Colour palette
Our primary and secondary colour palettes and how to apply them.
The Fight for Sight colours
Clear and consistent use of our colour palette will help us build recognition of our brand.
Our brand identity always prioritizes accessibility, and care should be taken when using our palette to ensure that our communications uphold high accessible standards.
Our colour palette consists of four core elements:
● Core palette: These are the colours that should be predominant across all our communications.
● Brights: These complement the core colours and add contrast, variation and interest to the overall brand palette.
● Dark variants: These are darker versions of our bright colours, for use when colour needs to be accessible against white.

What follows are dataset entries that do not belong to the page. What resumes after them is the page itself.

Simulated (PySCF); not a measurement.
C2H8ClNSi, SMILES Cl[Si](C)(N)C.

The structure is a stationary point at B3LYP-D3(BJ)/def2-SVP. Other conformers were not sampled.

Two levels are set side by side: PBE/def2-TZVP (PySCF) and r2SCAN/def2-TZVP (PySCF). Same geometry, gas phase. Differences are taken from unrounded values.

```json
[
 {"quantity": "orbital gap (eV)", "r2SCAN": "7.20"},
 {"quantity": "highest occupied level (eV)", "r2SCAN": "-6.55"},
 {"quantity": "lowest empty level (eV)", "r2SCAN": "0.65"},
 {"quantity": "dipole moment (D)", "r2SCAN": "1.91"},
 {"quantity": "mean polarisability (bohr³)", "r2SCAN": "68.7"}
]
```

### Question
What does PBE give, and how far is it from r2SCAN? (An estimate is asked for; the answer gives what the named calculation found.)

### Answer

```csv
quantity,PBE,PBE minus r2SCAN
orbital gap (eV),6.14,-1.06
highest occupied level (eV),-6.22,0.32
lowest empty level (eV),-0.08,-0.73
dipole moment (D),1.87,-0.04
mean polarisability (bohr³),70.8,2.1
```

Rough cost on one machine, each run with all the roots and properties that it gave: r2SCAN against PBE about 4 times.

● Neutrals: A set of grey tones plus white for use as UI background colours, outlines and text.
We've listed specifications for print and online and approved colour combinations.
Bright palette
Including Turquoise, our palette of brights is made up with the addition of Lilac and Lime. These bright colours complement our primary palette whilst creating accents, contrast and interest across our applications.
Turquoise
R27 G251 B249
#1BFBF9
C59 M0 Y15 K0
Pantone® 3255
Lilac
R187 G152 B248
#BB98F8
C36 M41 Y0 K0
Pantone® 2655
Lime
R216 G252 B127
#D8FC7F
C23 M0 Y64 K0
Pantone® 374
Dark variants
Each of our bright colours has a corresponding darker accessible version, for use in large text and graphics to provide extra contrast when used against a white background.
Teal
R0 G130 B155
#00829B
C82 M29 Y29 K9
Pantone® 7459
Purple
R102 G56 B209
#6638D1
C80 M79 Y0 K0
Pantone® 266
Olive
R120 G160 B0
#78A000
C60 M17 Y100 K3
Pantone® 377
Neutral palette
Our neutral palette is made up of white and grey tones, which support the core and bright palettes. Black and dark grey can be used for type, depending on the background and application. Off white can be used as a background colour when appropriate and used online as part of the UI system.
Black
R0 G0 B0
#000000
C0 M0 Y0 K100
Dark grey
R60 G60 B60
#3C3C3C
C0 M0 Y0 K82
Off white
R245 G245 B245
#F5F5F5
C0 M0 Y0 K5
White
R255 G255 B255
#FFFFFF
C0 M0 Y0 K0
Colour specifications
The colours are specified in RGB/Hex (for web use, on screen presentations and PDF documents intended for onscreen use only), CMYK (for four colour offset printing), and Pantone* (for single colour printing).
Tints
Tints are a paler version of a colour made from a mixture of the colour and white that lightens it or is achieved with transparency/reduced opacity on top of white.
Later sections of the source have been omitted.